To: Scott H. Davis who wrote (9942)8/2/1998 10:01:00 AM
From: dowman  Read Replies (1) | Respond to of 14328
 
This has nothing to do with whether Triby's tax status will change. It has to do with how one values a stream of earnings in the US markets. And the market will "adjust" the valuation to reflect US tax rates. Warren Buffett has been quoted here, so let me add one. He has said to act like you are buying the business, not becoming a shareholder. And a buyer of the entire business would determine what he would pay for the company based on a full American tax rate. I think another problem in terms of valuation is that the margins for this business don't look that good. Gross margins in the low 30's last year and net margins in the last qtr. of about 10% are just not that high. As all of the profits so far are from acquired lines it is fairly obvious that the acquired lines are not that profitable. That is likely the reason they do not break out sales by product line. My guess is that the lines acquired have little or no real growth prospects and were not really in demand domestically. The Triby tax rate was most likely the real factor in the purchase. Not a profitable business for the seller, but adds growth for the buyer. All part of trying to build a business, but the market will "level" for a lower gross margin business. Unless and until there is internally generated growth from higher margin products these will be a hidden but real issues in terms of valuation.



To: Scott H. Davis who wrote (9942)8/3/1998 9:38:00 AM
From: Steve Stuart  Read Replies (1) | Respond to of 14328
 
I side with Scott on this one, although dowman brings up some interesting points. Personally, I value all of my stocks as a stream of future earnings/dividends/etc. I don't "penalize" TRIBY for their low-tax status, although I do "penalize" some U.S. stocks chewing through years of tax loss writeoffs.

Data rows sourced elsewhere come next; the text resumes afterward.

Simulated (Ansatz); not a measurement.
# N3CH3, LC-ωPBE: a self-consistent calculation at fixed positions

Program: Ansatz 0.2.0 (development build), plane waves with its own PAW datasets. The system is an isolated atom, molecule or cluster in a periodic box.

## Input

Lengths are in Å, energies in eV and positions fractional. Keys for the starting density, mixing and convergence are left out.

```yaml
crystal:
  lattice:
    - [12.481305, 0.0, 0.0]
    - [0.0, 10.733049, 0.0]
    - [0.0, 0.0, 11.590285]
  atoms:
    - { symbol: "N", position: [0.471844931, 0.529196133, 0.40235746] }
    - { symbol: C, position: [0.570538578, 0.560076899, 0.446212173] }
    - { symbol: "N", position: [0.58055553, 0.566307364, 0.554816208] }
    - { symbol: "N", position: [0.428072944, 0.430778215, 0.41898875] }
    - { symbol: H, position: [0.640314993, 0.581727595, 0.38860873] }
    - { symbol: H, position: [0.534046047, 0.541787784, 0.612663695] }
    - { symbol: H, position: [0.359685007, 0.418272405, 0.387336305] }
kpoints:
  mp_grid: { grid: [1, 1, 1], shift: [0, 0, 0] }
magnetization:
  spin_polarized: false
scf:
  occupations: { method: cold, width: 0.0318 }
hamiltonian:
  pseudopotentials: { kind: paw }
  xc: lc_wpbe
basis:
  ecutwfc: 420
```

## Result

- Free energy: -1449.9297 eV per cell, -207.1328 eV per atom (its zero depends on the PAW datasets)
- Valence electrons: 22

Another accounting point that is perhaps more relevant in this case: under Irish rules, TRIBY is allowed to capitalize goodwill costs instead of expensing them over several years as a U.S. company would have to. This creates another type of "penalty" that should be applied to TRIBY's earnings when comparing them to those of U.S. companies.

Another way of looking at it: many analysts use EBITDA or some such construction to get at the real cash flow behind the reported earnings. For acquisitive U.S. companies, EBITDA is typically higher than EPS. For TRIBY, this difference is not as significant. TRIBY doesn't get penalized in this case, it just doesn't get as big a boost as U.S. companies.